A former British soldier accused of escaping from prison made contact with Iranian security forces before contacting MI6 to say he wanted to work as a “double agent”, his trial has heard.

Daniel Khalife, 23, is accused of collecting secret information and passing it to “agents of Iran”.

He told police he had made contact with the Islamic Revolutionary Guard Corps, but later said he had intended to sell himself to the UK security agencies, the jury was told.

The former soldier contacted MI6 in 2019, claiming he wanted to work as a “double agent” for the service, the court heard.

After his arrest, Khalife is alleged to have escaped from HMP Wandsworth in south London while on remand, by strapping himself to the underside of a food delivery lorry on September 6 2023.

Khalife may have begun to think about espionage as early as March 2019, the opening of his trial at Woolwich Crown Court heard.

In September 2018, two weeks before his 17th birthday, he joined the British Army as a junior soldier, completing a 23-week course at the Army Foundation College, at Harrogate in North Yorkshire, jurors heard.

Khalife, who was brought up in Kingston, south London, by his Iranian mother, decided to join the Royal Corps of Signals which provides communications, IT and cyber support, the court was told.

Before moving to Blandford Forum, in Dorset, for his specialist training in 2019, Khalife underwent and passed security clearance, giving him access to secret information, the trial heard.

The soldier completed his year-long course in early 2020, and was posted to the 16th Signal Regiment in Stafford, the jury was told.

In April 2019, he created a contact with the +98 dialling code for Iran from the UK, his trial was told.

When interviewed by police in January 2022, the soldier said he made contact with a well-known individual connected to the Islamic Revolutionary Guard Corps, the court heard.

“His aim in doing so was clearly to offer himself as an asset to Iran’s external security apparatus,” prosecutor Mark Heywood KC said.

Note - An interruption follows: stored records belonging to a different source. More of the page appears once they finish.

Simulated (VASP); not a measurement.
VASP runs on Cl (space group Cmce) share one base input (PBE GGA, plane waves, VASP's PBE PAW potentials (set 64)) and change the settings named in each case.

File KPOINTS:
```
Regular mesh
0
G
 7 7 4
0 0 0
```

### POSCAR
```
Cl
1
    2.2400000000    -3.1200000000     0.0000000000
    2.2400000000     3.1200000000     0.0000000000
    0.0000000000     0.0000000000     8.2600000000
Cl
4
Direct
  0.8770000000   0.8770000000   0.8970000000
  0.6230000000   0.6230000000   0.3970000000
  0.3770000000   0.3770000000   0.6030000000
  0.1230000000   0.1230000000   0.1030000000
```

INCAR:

“The prosecution case is that he began a process of obtaining, recording and communicating material, information of a kind that might be or was intended be useful to an enemy of the UK,” Mr Heywood continued.

Kahlife also told the police that in due course he had been transferred to an English speaking handler.

But the soldier later claimed the affair had been an elaborate double-bluff, and that he intended to sell himself to the UK security agencies, the jury heard.

“Mr Khalife said that he actively pursued that relationship, although what he came to say to the police was that all the while he was trying to engage in a double bluff, in reality, he said he was involved in an attempt to be able to sell himself to the UK security agencies,” Mr Heywood said.

“It will be for you to say whether his motives were simply mixed or whether he was playing a cynical kind of game,” the prosecutor told jurors.

He later sent a message under a false name to MI6 using the “contact us” page of their website, claiming he wanted to work as a “double agent” for the service, the court heard.

His email said he had been asked to provide the Iranian government with information, and had sent them a fake document for which they paid him 2,000 US dollars (£1,500) left in a “dog waste bag” in Mill Hill Park, the trial was told.

The jury was shown a selfie of Khalife taken in the north London park, and a photo of an envelope inside a dog waste bag.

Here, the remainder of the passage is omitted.